County officials say subsidized recycling program cuts landfill costs

Posted

REGIONAL— For most residents of St. Louis County, recycling waste is a matter of tossing our cans, bottles, and paper products in a big blue bin— and forgetting about it. Yet behind the scenes, there’s a complex system in place to sort and transport all those materials for reuse by manufacturers in a long list of everyday products.

Those materials are traded in a marketplace that is increasingly influenced by global factors, most recently the decision by China to sharply limit the imports of recycled materials from the United States.

For years, China’s demand for raw materials had seemed limitless, and that helped to maintain prices for the plastics and paper that have poured in daily to the St. Louis County recycling facility near Virginia.

Even when prices were relatively high, St. Louis County has never turned a profit on the county-wide recycling program. Instead, the county spends an average of at least $100,000 a year subsidizing the process.

Last year, the county budgeted $675,000 to contract with Greenforest Recycling Resources, of Brainerd, for collecting and sorting the county’s recycled materials. They actually spent $725,000. Much of the difference is from unfunded state mandates, such as electronics recycling, or from materials that are recycled, but not part of the standard waste stream. According to Program Coordinator Dave Fink, most of that cost is out of the hands of the county.

“The market is like a rollercoaster when it comes to how much the companies can pay,” Fink said. “It’s been at the bottom for a while.”

What’s driving the market for recycling is two-fold.

On one hand, making new material products is actually cheaper than reusing most recycled material. But there is a bigger, silent, hand at play—politics.

While Fink said most of the collected materials in the county stay in the Midwest, Greenforest owner Jeff Grunenwald said the prices the market follow are not set locally.

“China is blocking a lot of material, whether it is quality issues with some companies or just putting on tariffs,” he said. “It causes a backlog that allows mills to name their price.”

And those prices can be really low, and in some cases, even cost prohibitive.

“Category one and two plastics (such as a milk jugs) can reliably get five to six cents per pound,” Program Planner Steve Pellinen said. “The other categories (three through seven, such as yogurt containers) we were lucky if we got a penny per pound.”

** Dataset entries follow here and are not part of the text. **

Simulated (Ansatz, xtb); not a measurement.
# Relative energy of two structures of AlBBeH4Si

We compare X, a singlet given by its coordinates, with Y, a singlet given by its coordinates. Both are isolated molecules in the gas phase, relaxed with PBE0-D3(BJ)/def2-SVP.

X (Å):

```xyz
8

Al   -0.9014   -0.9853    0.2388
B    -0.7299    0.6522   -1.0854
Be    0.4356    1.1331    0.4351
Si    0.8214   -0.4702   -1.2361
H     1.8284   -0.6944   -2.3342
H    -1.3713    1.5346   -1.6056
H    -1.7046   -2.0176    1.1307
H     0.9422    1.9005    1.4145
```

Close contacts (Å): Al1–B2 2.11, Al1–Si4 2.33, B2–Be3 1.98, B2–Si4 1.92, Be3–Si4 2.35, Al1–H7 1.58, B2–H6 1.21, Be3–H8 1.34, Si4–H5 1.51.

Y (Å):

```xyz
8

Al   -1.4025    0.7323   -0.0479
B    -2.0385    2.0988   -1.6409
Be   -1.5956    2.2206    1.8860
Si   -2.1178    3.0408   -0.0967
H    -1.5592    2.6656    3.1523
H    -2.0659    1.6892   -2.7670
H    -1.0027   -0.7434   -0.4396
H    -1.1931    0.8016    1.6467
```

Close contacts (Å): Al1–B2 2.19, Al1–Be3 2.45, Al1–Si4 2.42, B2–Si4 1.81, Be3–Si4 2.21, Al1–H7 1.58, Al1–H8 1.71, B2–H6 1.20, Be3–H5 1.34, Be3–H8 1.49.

The county stopped collecting those plastics because it wasn’t worth the expense.

Prices could rebound slightly if the United States and China found common ground on trade. “There is opportunity to move materials between the countries again,” Grunenwald said, “but it will still be inspected with a lot of scrutiny.”

While the material the county collects fetches little in the marketplace, the cost to transport those materials can be hefty.

“About half of the cost is just hauling the material from the greater county area to a transfer facility,” Pellinen said.

In the past, according to Fink, the county contracted with mining companies to haul the material to the Twin Cities on empty trucks after they made deliveries to local mines.

Despite the costs associated with the county’s recycling effort, Fink said it’s still cheaper than landfilling. “It’s all about landfill abatement,” Fink said. “We just did a cover of 9.5 acres of a sanitary landfill. It cost us $1.3 million to do that. The last landfill cell constructed was in 2012 at 5 acres for $1.5 million. Recycling is a good fit for the environment as a whole. Some year it will pay for itself.”

Currently, the county takes in 52,000 tons of waste annually at the regional landfill. But a significant amount of that could still be recycled. According to Pallinen, just over 12 percent of that trash that ends up landfilled is paper with other potentially recyclable materials making up an additional 10 percent.

In total, about 106,000 tons were collected in waste from households, commercial and industrial applications from everywhere in the county except for Duluth. About 52 percent of that was recycled.

To get the public more involved in recycling, Fink said the county has a number of events each year bringing mobile collection sites to towns around the region.

School children from every district also visit the facility in Virginia and several schools, including North Woods, actually have a collection site on their property.